United States Ambassador to the United Nations Nikki Haley on Wednesday praised a film documenting the harrowing tribulations of two Holocaust survivors as “a journey toward truth.”

Speaking at the Ambassadors Against BDS event at the UN, Haley contrasted the film, created by Sara Greenberg, with the Boycott, Divestment, Sanctions campaign intended to vilify Israel. “The effort to delegitimize Israel that travels under the name BDS is something very different,” she stated. “It is a movement away from truth and away from history.”
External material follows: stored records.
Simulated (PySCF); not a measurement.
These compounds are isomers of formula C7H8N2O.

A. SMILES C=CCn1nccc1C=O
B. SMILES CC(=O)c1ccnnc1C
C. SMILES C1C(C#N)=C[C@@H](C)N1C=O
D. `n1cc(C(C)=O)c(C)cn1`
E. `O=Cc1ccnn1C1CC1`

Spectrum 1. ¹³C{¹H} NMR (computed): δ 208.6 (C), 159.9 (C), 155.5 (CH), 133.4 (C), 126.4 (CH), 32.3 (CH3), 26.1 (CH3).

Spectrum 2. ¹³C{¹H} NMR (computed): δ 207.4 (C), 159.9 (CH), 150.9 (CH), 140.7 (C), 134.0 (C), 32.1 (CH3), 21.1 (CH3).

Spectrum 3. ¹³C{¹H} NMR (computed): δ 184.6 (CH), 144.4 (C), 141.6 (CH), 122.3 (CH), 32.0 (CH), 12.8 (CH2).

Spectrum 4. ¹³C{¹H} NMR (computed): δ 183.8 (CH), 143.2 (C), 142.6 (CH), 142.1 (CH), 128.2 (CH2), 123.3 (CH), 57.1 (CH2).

In the film, B-2247, Greenberg seeks to understand the ordeals her maternal grandparents, Joseph and Rila Gringlas, suffered in the Holocaust. Her efforts began as a child when her curiosity was piqued by her grandfather’s Auschwitz concentration camp tattoo, the title of the film.

The Gringlas and Greenberg families traveled to Eastern Europe in 2005 to see the towns where the filmmaker’s grandparents grew up and to visit Auschwitz, where her grandfather was interred. Recalling when he first arrived, Gringlas said, “At night we saw four crematoriums — the sky was all red from burning, from burning.”

“Hate comes into people like a sickness. They think that other people shouldn’t live, and they should live,” Gringlas said while touring the ruins of the crematoriums. “If you allow this to happen, it’s still going on even now after 50 years. We still what’s going on in the world … still coming out of sick people. They want to hate. They want to destroy. They want to kill. People don’t learn nothing, no lesson.”

Gringlas returned to Auschwitz in 2013 under slightly different circumstances, accompanied not only by his family, but also by a contingent from the Israel Defense Forces. He expressed his appreciation in an address:

Good morning generals, soldiers, friends and family. It’s difficult to be here in Auschwitz, a place where I witnessed such death and destruction. But it’s an honor to be here with you, the Israeli Defense Forces. Today in Auschwitz I know I have regained dignity. If [the] Jewish state and IDF had existed in the late 1930s, the fate of millions of Jews would have been different. Now we have a Jewish state and a homeland of the Jewish people. And for this I say thank you. Todah Rabba. [Thank you very much.] Am Yisrael Chai. [The people of Israel lives.]